After his guitar took a turn for the worse following its second trip into audience, the front man decided to leave the busted ax with a lucky member of the audience as a souvenir. As could be predicted, civility did not ensue. An all-out wrestling match resulted between a half-dozen fans battling for the prized guitar, ultimately ending with at least three grown men rolling on the grimy floor, using blown-out thumb-wrestling tactics to score the prize.
In the end, the show was thoroughly engaging and energizing, as crowd participation like that is hard to ignore; though maybe a bit more discretion from the stage would have been appreciated. We get that you are tired, but don’t try to cut the set short when you break your guitar after passing through the audience and guilt trip the crowd by putting on the “I’m losing my voice” bit.
Earlier in the day, and on the complete opposite end of the audio spectrum, Holy Spirits, a super low-key group from Brooklyn played the Mast Brothers Chocolate Shop in Williamsburg, a hipster’s Willy Wonka-with-a-beard chocolate paradise.
The performance was very well suited for the space. The complex harmonies and subtle instrumentation of Holy Spirits seemed to blend with the old wood furniture and the burlap sacks of cocoa beans spread throughout the shop, creating a very homey feel catering to all of the senses.
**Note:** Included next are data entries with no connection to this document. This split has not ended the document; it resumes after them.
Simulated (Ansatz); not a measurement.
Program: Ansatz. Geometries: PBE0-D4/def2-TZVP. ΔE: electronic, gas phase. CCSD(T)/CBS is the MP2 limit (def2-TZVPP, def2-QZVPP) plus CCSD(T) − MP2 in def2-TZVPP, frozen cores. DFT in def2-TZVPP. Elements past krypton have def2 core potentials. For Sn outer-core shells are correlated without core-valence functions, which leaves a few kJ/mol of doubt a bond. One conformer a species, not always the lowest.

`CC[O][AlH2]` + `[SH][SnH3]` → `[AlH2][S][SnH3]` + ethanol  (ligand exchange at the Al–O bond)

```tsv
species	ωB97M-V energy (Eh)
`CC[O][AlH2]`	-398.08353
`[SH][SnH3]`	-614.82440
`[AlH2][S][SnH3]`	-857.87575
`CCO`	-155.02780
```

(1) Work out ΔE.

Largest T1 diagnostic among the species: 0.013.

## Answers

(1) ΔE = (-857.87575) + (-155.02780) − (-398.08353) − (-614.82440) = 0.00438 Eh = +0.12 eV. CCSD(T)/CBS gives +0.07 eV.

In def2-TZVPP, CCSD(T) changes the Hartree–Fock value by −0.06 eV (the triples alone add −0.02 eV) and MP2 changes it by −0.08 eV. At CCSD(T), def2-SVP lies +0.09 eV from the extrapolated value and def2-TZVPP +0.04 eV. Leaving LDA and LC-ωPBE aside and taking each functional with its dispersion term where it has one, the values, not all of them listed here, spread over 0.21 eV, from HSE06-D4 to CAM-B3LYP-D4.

The Holy Spirits, who play with anywhere from three to nine performers, sported a 4-piece on Saturday, consisting of one classical guitarist, a violinist, a minimalist drum kit and an auxiliary vocalist to support the group’s front man Aaron Hodges. The performance was surely a brief departure from the typical CMJ night filled with rock ‘n’ roll debauchery, but provided a unique treat for the senses of sight, hearing and smell.